Thursday, July 10, 2008

Louise Erdrich's THE PORCUPINE YEAR

Today, Elizabeth Bird (a blogger at School Library Journal), posted her review of Louise Erdrich's The Porcupine Year. It is Erdrich's third book in a series that began with The Birchbark House.

Bird clearly loves the book. I don't know if she posts a live countdown for every book she reviews, but there is one there for the moment when The Porcupine Year hits the shelves on September 2nd.

Earlier this year I listened to Erdrich read from her new novel, The Plague of Doves. It came out in April and is in its third printing. The story she tells is based on the lynching of three American Indians in 1897 in North Dakota. At the 2006 New Yorker Festival she read aloud the story "The Plague of Doves" that would become the novel. If you want to hear that reading, click here.

I bring up her reading here because today, months after I heard her read, those voices are still with me. A gifted writer, she is also an outstanding reader. I'd love to hear her read aloud The Porcupine Year! Like Elizabeth, I was taken with the dialog.

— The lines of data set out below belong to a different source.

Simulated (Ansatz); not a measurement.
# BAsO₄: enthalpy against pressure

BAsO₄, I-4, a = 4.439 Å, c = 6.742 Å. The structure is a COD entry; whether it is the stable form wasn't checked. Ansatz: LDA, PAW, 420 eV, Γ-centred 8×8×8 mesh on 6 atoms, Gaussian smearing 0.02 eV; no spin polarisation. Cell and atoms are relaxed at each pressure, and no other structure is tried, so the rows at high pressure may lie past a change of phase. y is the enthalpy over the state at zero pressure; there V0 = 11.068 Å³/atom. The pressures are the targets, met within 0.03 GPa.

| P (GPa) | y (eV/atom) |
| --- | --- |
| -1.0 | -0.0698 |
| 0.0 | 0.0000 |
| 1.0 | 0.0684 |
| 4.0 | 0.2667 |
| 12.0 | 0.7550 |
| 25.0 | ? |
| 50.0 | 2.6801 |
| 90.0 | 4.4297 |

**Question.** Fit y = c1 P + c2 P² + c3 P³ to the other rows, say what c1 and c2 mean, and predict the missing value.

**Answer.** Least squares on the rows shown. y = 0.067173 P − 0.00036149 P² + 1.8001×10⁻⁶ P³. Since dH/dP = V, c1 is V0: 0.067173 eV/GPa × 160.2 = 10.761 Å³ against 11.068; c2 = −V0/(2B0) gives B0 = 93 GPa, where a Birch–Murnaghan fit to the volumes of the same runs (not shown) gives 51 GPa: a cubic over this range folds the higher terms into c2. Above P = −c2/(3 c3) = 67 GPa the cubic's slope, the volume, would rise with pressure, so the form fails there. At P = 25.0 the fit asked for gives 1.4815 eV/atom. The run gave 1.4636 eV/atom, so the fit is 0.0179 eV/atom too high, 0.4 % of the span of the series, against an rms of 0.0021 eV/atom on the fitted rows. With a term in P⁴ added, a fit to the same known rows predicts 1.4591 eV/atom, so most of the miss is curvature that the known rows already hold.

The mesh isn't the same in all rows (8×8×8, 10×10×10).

And, as with her first book, Erdrich gives us an honest portrayal of peoples in conflict. In her books, there is none of the savage melodrama that Wilder uses in her series. The world might be a better place if we replaced every copy of Wilder's Little House on the Prairie with Erdrich's series. In Erdrich, children see human and humane, fully developed Native characters whose culture is in conflict with those who want what they have. Thoughtful and thought-provoking.

4 comments:

Anonymous said...

In the interest of complete and utter honesty, I cannot take credit for the countdown. Harper Collins offer it as a blog option on some of their bigger books. I just hadn't found one worthy of the feature until now. Thanks for linking to me!

Anonymous said...

I loved the other books - can't wait to see this one. I have a basic question, though. If the book isn't out yet - how did you get to read it?!?!

- Kara

Debbie Reese said...

Publishing houses send review copies out to review journals like SLJ. When BIRCHBARK came out, I think I asked to be placed on the distribution list for review copies of the sequels. I think they said ok (to put me on the list) because of my research and teaching in American Indian Studies/children's lit.

Allison said...

Hello!
I am a teacher education student at the Univ. of Wisconsin who was in a fourth-grade classroom this semester. As part of their study of the Native Americans of Wisconsin, they listened and followed along to The Birchbark House on tape. The children loved it so much they would beg to keep reading it. Personally, I have read the whole series as part of my Social Studies methods class and because I wanted to know what the children were reading. I loved the books! I'm still in the process of learning how to teach Native culture and history in the classroom, but I wanted to say that as a future teacher, I do care. I was at the UW School of Education's "American Indians in Children's Literature" presentation, and I found it very helpful. I hope to include many of those books in my own classroom someday. I just wanted to say thank you. The work that you do makes my job just a little easier.